The A0 stepping contains two IPC-inhibiting bugs; one relating to the micro-ops cache, and one relating to the SMT implementation.
Despite these present bugs, the features were enabled. Evidently, this is going to hinder performance by an unknown percentage.
The AM4 platform currently has issues detecting SSDs and also failed to detect an NVIDIA GeForce GTX 1080.
The Ryzen sample's memory controller suffers from instabilities with system memory at data rates above DDR4-2400, despite the fact that this specific sample supported DDR4-2666.
I'd probably read the article before quoting it if I was you ;
AMD has already publicly revealed, as of the New Horizon live event, that stock clock frequencies for production silicon Summit Ridge SKUs, will start at 3.40 GHz. That represents a 7.9% increase over the sample used here to gather the results. Zen's memory controller will also be capable of detecting DDR4-3200 modules, which will give the final product 33% more memory bandwidth than the sample here could take advantage of.
Ultimately started as an observation is now degraded into treading on egg shells, trying to explain how memory frequency and IMC strength are intrinsically related.
Joy. Lessons over
I'd probably read the article before quoting it if I was you ;
ignoring the small fact that I have linked 2 Z170 based motherboards , 1 can clock the ram higher than the above - based upon quality of the parts used; ergo IMC is only 1 part of the overall system.
apparently you have limited understanding in that.
And here we go.
It's only truth if it's positive.
That article is an opinion piece.
Also, it says "Detecting" not running.
Averaged across our seven games, we see a 2% boost in average FPS and a 3% boost in minimums going from DDR4-2133 to DDR4-3200, which is relatively impressive given the settings we were playing at (maxed out at 2560x1440, typically).
Overall, we've found that DDR4-2666 memory is definitely the optimal choice in terms of performance and value on both the X99 and Z170 platforms, and while faster memory will benefit the Z170 platform, it comes at a cost that likely isn't worth it for gamers when the money could go to other components like CPUs and video cards.
And your `facts` in regards to Ryzen are only facts if they are negative.

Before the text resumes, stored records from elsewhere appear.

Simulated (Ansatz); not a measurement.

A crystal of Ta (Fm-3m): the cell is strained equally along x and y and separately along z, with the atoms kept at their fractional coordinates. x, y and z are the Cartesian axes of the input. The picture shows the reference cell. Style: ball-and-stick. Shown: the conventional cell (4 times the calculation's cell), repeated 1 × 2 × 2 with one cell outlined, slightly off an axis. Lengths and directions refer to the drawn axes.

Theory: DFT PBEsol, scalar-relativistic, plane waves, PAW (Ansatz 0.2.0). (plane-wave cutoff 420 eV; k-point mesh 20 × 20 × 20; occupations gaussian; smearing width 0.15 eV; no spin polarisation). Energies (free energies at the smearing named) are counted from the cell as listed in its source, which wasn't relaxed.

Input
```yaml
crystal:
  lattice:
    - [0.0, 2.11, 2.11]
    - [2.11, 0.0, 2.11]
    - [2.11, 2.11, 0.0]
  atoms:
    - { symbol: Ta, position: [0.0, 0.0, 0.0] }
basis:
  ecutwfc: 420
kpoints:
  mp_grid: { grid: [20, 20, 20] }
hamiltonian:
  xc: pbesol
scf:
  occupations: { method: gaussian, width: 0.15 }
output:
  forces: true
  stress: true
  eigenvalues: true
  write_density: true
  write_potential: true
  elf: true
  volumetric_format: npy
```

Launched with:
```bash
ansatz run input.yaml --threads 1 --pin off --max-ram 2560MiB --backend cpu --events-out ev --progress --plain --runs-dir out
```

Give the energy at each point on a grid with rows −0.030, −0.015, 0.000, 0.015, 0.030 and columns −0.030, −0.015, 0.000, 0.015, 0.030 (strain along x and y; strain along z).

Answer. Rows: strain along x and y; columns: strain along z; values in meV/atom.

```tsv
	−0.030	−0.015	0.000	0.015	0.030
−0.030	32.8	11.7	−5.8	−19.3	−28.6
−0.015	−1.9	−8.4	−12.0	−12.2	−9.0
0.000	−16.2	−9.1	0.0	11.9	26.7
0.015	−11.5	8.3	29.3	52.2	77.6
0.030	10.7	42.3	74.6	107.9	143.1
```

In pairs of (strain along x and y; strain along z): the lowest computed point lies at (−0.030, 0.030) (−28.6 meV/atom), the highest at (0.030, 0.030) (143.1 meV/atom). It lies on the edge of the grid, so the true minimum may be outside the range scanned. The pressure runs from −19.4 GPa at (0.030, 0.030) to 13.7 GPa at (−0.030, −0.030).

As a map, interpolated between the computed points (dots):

ryzen is doomed , says martini , as it doesn't have quad channel - forgetting that kaby lake is dual channel as well
And I linked to the cheapest Z2170 boards that both put 3866MHZ DDR4 support there.
So...
And I linked to the cheapest Z2170 boards that both put 3866MHZ DDR4 support there.
So...
do you know how to read? I have said , 5 times now Z170
you are linking a completely different chipset. remarkable.
mm... a cording to that its the same specification as broadwell, other than dual channel.
I think for people to lay down a number and insist it can't go beyond that is not a smart thing to do, to be polite about it.
Even this argument that "AMD hysterically have weak IMC's" is a bit off context, Phenom II CPU's had an IMC bottleneck, which was cured by overclocking the IMC, which everyone did, including me, i don't see how that's relevant here.
Piledriver was rated at 1866Mhz, maybe thats more relevant here, i had two of those, i ran them both with 4 sticks of RAM at 2400Mhz, thats not weak at all.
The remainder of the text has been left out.